Github https://gist.github.com/ambuc/ac4ed787e1b9bb3eba08bb02c9b25c49

## The Puzzle⌗

Josh Mermelstein and I have decided to begin challenging each other to a series of a math/programming puzzles. He asked me to generate all possible valid English-language four-by-four crossword grids; that is, a grid of sixteen letters where every row and column is a real English word. One caveat was that no grid could have the same word twice.

An example grid:


ACTS --> (across) acts, lore, idea, teem
LORE     ( down ) alit, code, tree, seam
IDEA
TEEM


### The Difficulty⌗

It’s easy to think of a two really bad ways to solve this problem:

• You could try all $26^{16} = 4.36\times10^{22}$ grids and filter by validating their component words, or
• you could find real four-letter english words (there are a little over 2000 of them, so $2354 \text{ choose } 8 = 2.31\times10^{22}$ possible grids ) and try and fit them, eight at a time, on a grid.

## The Solution⌗

The best way I found was to:

• precompute a dictionary (called paths here) with
• keys like "a", "ab", "abc", and
• values corresponding to the lists of letters which, if put after their keys, would lead to real four-letter words.
• (For example, paths["wok"] = ['e','s'], or (perhaps less obviously), paths["z"] = [('a','e','i','o'].)
• lay out all possible starting grids, where
• the top row and leftmost column were filled out
• with two real four-letter words
• whose first letters were the same
• for each grid (node, really),
• find the next blank,
• find the partial word above it,
• find the partial word to the left of it,
• look them both up in paths,
• take the intersection of the resultant lists
• for each character in this intersection,
• create a list of child nodes with the blank square filled in.
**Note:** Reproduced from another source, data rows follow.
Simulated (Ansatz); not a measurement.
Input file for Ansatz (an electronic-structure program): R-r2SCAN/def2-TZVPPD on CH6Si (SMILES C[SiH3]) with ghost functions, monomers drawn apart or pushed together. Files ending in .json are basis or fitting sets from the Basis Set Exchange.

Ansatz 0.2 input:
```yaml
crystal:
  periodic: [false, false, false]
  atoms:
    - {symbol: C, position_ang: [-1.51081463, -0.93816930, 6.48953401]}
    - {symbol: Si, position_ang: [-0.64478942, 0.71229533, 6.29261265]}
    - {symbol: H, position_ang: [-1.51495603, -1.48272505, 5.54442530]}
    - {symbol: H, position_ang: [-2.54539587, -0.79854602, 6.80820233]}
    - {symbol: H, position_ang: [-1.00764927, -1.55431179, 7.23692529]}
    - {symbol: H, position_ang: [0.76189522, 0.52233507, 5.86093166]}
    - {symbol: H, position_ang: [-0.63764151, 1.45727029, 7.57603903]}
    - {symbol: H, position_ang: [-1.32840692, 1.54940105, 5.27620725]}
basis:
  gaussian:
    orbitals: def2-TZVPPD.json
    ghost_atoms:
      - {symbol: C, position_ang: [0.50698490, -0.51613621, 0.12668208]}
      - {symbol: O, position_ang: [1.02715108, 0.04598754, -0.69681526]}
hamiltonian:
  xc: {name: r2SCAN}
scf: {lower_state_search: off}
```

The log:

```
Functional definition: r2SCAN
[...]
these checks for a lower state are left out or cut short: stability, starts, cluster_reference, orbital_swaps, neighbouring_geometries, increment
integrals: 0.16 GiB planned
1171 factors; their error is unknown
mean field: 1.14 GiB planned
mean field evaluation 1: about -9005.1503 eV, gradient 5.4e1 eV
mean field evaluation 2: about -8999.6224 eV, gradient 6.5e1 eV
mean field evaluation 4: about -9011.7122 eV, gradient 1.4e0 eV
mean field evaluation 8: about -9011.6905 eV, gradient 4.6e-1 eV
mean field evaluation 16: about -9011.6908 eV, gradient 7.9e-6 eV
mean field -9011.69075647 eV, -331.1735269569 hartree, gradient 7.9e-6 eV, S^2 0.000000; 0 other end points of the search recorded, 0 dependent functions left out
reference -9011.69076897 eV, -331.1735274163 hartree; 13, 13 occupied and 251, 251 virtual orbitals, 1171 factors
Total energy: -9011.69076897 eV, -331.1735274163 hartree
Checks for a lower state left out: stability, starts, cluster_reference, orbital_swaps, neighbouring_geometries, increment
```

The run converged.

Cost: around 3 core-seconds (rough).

In this way, we guarantee that any placement will always lead to a real word in that row and column.

### Annotated Code⌗

I’ll present the code annotated below, or in its entirety in the attached gist.


import qualified Control.Monad   as N (forM)
import qualified Data.Maybe      as B (isJust, isNothing, catMaybes)
import qualified Data.Char       as C (isAsciiLower)
import qualified Data.Function   as F (on)
import qualified Data.List       as L (all, nub, groupBy, intercalate)
import qualified Data.List.Split as L (chunksOf)
import qualified Data.Map.Strict as M (Map, insert, empty, unions, findWithDefault)
import qualified Language.Words  as W (allStringWords)

-- A box can either have a single character or nothing. Using the Maybe monad
-- here turned out to be a really useful decision, with functions like isJust
-- and catMaybes doing the heavy lifting for the most part.
type Box = Maybe Char

-- A grid is just a list of boxes. This was originally implemented as a
-- Data.Matrix Maybe Char, but it turned out to be very slow compared to a
-- stupid list. That said, I ended up having to rewrite the getters and setters,
-- as seen below.
type Grid = [Box]

-- One issue I ran into a lot was confusing row and col indices. Defining a
-- custom datatype akin to Either helped solve this -- it's a lot harder to pass
-- a Row index as a Column if the compiler catches it ;)
data Idx a = Row a | Col a deriving (Eq, Ord, Show)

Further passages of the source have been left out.